I've begun the process of updating my vsan format from v7 to v13. Almost immediately, I got messages about being close to running out of disk space in my vsan datastore, and also got this error on one of my cache drives:
Observed excessive log congestion, data evacuation is complete
Remove the diskgroup from vSAN and add it back
I have 6 hosts, each with 1 ssd and 6 hdds, and a disk group per host. The above error is pointing to the ssd on one of the hosts.
Does this mean:
1. That my disk group is now not adding capacity to vsan, and I can simply remove it and add it back with no impact?
2. That if I remove/re-add this group I'll lose this significant amount of storage, which *will* cause me to run out of disk space?
3. Something else?
I've searched everywhere, but I can't find an answer. I've created a ticket, but had to call it sev 2 since I'm not technically "down".
I believe this is effect of DDH
Dying Disk Handling is a method that vSAN uses to check the health of disks/diskgroups in order to detect an impending disk/diskgroup failure or a poorly performing diskgroup due to congestion.
I suspect the DG was unmounted automtically as vSAN detected congestion on the SSD cache tier and thus it was not contributing to capacity. more reading here
There may have been congestion due to movent of VMs or objects after the upgrade, this may have lead to congestion on a particular disk-group.

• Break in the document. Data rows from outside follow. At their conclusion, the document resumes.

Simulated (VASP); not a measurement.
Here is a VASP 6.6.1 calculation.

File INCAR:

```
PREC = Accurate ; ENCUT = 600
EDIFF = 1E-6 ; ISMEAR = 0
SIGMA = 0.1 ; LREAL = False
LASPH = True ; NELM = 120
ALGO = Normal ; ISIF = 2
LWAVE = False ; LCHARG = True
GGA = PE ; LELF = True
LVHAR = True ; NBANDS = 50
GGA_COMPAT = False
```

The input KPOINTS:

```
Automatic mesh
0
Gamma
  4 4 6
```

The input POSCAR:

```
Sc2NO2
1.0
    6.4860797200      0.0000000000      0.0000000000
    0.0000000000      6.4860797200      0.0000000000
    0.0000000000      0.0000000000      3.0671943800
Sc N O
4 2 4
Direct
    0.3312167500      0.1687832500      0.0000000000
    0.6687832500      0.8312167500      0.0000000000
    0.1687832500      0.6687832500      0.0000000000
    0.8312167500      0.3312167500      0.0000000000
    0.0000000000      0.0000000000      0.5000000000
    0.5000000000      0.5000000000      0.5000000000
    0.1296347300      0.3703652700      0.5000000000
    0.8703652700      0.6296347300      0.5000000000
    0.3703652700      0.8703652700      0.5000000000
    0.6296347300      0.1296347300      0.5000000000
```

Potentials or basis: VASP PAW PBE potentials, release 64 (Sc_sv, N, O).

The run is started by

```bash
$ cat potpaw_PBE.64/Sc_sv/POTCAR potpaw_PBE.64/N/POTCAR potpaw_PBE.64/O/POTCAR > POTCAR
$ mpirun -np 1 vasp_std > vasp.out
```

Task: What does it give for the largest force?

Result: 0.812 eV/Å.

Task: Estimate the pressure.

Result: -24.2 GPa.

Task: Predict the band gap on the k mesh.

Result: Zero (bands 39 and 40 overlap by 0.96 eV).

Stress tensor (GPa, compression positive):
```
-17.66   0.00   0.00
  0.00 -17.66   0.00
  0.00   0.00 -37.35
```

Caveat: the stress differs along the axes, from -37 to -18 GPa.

Another posibility of movment of data is large VMDKs may have been reformatted after doing the object conversion which may have triggered a resync or movement of data
I would suspect putting the affected host in MM mode , deleting affected DG and re-creating it , and letting the objects to resync back will probably help.
vSAN also has a protection mechanisim in case a resync fills up a diskgroup and will suspend reysncs if it runs low on space.
Prob leave to support to advise you best though as they will prob want a closer look.